China's stocks pick up following Xinhua's editorial addressing market anxiety
Published: Jul 29, 2021 10:52 AM
stocks Photo:CFP

stocks Photo:CFP

China's stock markets started the day positively on Thursday following an editorial by the Xinhua News Agency saying the recent regulatory policies targeting Chinese platform economy and tutoring firms are not part of a larger crackdown, but aiming to foster a healthy development of the industries. 

The message from Xinhua late Wednesday night had an instant calming effect with Shanghai Composite Index up 1.26 percent, Shenzhen Component Index up 2.16 percent and tech-heavy ChiNext index up 2.75 percent at the opening session on Thursday. 

Stocks of sodium-ion battery and semiconductors led the growth at A-share markets. 

The editorial addressed market anxiety over recent regulatory efforts, which have also been reflected at the Hong Kong stock market on Thursday. 

Hong Kong's Hang Seng Index rose by 2.93 percent and returned to the 26,000 mark at the opening session, with technology and biomedicine stocks skyrocketing, ending the losing streak for days. 

Shares of technology giant Tencent jumped more than 7 percent. Stocks of online food delivery platform Meituan soared by nearly 11 percent. 

The Chinese economy remains well placed, its reform and opening-up pledge continues unchanged and its capital markets are still intact, Xinhua said in the article. 

China's regulatory policies targeting the platform economy, private education and tutoring, among other sectors in fact aim at the country's long-term development, according to Xinhua. 

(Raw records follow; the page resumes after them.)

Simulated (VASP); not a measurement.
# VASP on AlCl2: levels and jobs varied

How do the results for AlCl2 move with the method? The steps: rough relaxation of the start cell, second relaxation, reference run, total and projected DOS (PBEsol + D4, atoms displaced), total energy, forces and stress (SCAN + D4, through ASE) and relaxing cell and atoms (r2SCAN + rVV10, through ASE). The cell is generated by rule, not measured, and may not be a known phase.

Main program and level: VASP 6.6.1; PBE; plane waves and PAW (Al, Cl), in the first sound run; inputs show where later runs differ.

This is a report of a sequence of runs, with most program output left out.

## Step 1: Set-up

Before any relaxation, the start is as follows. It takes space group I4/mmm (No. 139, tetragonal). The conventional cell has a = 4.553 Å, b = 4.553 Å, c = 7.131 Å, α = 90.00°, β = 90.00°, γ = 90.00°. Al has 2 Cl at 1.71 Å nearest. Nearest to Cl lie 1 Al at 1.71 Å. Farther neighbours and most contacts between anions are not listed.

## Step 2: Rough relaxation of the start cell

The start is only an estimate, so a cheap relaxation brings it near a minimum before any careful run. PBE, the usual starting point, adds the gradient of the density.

The sweeping overhaul mandating tutoring firms to be registered as non-profit organizations was officially announced on Saturday. Curriculum tutoring firms in China will no longer be allowed to raise capital in stock markets and foreign investment in the sector will be banned.

The announcement struck the broader stock market in the first two days of the week, with the Chinese mainland stocks and the Hong Kong market posting losses across the board.